Jon Sparkes, CEO at Crisis, added: “We constantly hear how the severe lack of affordable homes is leaving families going without food, missing bill payments, and ultimately being pushed into homelessness.
“We need to see action if we are to prevent thousands of people from losing their homes.
“The next government cannot ignore the widespread public desire to change the system – it must do all it can to make sure everyone has a home they can afford.”
Eight years ago, Les hurt his back and was no longer able to work.
He stayed with friends and family, but when his aunt became ill, he became homeless.
Les applied for Housing Benefit and found that the rate he was offered was not enough to afford the cheapest of rents in his area.
Les said: “I quickly realised that on what they offered me in Housing Benefit there was no way I could afford a private-rented place.
“I also needed somewhere that was on the ground floor because of my health, so it just seemed impossible.
“The only option I had was a council flat, but the waiting list was years’ long. They sold all the social housing off in the eighties, and even the ‘affordable’ rents, they are not really affordable. It’s a joke.
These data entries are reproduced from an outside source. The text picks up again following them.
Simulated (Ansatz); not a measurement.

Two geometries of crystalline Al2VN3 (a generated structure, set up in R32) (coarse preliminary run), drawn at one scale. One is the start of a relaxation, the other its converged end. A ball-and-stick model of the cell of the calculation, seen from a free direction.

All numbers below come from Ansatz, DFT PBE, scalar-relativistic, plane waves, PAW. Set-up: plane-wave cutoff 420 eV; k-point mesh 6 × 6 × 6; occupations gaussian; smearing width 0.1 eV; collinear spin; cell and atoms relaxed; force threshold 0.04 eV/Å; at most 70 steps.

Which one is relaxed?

“I could easily have ended up on the street then, but I was put in touch with a charity that helped me. They helped me tremendously and supported me with the council.
“The process still took two years, but I was extremely lucky to get into my adapted council flat this February. Here the rent is very low, so I can afford it, but many other people I know are not so fortunate.
“I know people who’ve been made homeless because they couldn’t afford private rents on the level of Housing Benefit available.”